NOTE 8 - COMMON AND TREASURY STOCK:
<TABLE>
<CAPTION>
                                                              March 31,     September 30,
                                                                 1999            1998
                                                              ----------    -------------
<S>                                                           <C>             <C>       
         Common Stock:
           $.10 par value, authorized 5,000,000
           shares, issued and outstanding 2,387,332
           shares and 1,644,301 shares, respectively.         $  238,733      $  164,430
                                                              ==========      ==========

NOTE 9 - INCOME TAXES:
         The components of the deferred tax asset are:
                                                              March 31,     September 30,
                                                                 1999            1998
                                                              ----------    -------------
Deferred tax asset                                            $2,867,591      $2,867,591
 Less: Valuation allowance                                    (1,854,462)     (1,854,462)
                                                              ----------      ----------

     Net deferred tax asset                                   $1,013,129      $1,013,129
                                                              ==========      ==========
</TABLE>

         Financial Accounting Standards Board Statement No. 109, "Accounting for
Income Taxes", requires that the Company record a valuation allowance when it is
"more likely than not that some portion or all of the deferred tax assets will
not be realized". It further states that "forming a conclusion that a valuation
allowance is not needed is difficult when there is negative evidence such as
cumulative losses in recent years".

                                       14
<PAGE>


                                   (Unaudited)

                         BOONTON ELECTRONICS CORPORATION
                          NOTES TO FINANCIAL STATEMENTS
                                 MARCH 31, 1999


         The ultimate realization of this deferred income tax asset depends on
the ability to generate sufficient taxable income in the future. The Company is
undergoing substantial restructuring changes and has made strategic realignments
of its operations in association with its Plan or Reorganization that management
believes will result in future profitability. While it is management's belief
that these measures will allow the total deferred income tax asset to be
realized by future operating results, the losses in recent years and a desire to
be conservative make it appropriate to record a valuation allowance.

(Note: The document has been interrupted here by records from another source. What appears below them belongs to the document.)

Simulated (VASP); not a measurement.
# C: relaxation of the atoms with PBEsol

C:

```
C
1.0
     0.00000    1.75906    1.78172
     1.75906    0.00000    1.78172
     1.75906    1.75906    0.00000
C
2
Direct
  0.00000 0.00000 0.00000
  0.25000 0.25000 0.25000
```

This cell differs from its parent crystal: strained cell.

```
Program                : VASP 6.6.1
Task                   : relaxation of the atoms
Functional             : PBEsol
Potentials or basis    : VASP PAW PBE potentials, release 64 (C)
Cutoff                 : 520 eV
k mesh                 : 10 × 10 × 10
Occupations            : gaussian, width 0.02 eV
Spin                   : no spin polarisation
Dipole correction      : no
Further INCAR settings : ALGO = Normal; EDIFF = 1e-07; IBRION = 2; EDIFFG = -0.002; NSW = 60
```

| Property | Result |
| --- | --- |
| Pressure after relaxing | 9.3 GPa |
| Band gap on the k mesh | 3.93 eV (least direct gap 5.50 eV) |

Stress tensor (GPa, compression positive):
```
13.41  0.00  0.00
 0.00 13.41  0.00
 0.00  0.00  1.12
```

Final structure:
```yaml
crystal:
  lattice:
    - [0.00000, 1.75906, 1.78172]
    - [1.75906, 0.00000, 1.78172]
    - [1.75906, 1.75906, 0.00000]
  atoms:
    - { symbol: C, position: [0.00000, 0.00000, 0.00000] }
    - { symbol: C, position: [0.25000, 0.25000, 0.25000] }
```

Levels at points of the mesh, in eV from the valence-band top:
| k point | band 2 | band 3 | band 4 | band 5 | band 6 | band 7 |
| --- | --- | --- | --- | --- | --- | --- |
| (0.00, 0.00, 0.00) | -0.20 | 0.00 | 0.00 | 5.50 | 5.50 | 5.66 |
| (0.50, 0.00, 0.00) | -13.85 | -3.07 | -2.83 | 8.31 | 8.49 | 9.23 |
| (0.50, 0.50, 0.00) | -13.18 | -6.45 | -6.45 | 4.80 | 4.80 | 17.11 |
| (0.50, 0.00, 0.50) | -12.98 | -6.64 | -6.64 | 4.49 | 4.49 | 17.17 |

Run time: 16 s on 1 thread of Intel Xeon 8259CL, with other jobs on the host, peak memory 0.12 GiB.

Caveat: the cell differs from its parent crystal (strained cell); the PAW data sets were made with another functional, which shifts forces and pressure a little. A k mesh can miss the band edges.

         Accordingly, the Company has provided a valuation allowance (based on
estimated future taxable income) for the portion of the total deferred income
tax asset that will not be realized as related to the operating loss
carryforward.

         Income tax laws allow for the utilization of loss carryforwards over
periods not to exceed 15 and 7 years for Federal and State purposes,
respectively. If the Company is not able to generate sufficient taxable income
in the future through operating results, increases in the valuation allowance
will be required through a charge to expense (reducing stockholder's equity). In
the event the Company reports sufficient profitability to use all of the
deferred income tax assets, the valuation allowance will be eliminated through a
credit to expense (increasing stockholder's equity).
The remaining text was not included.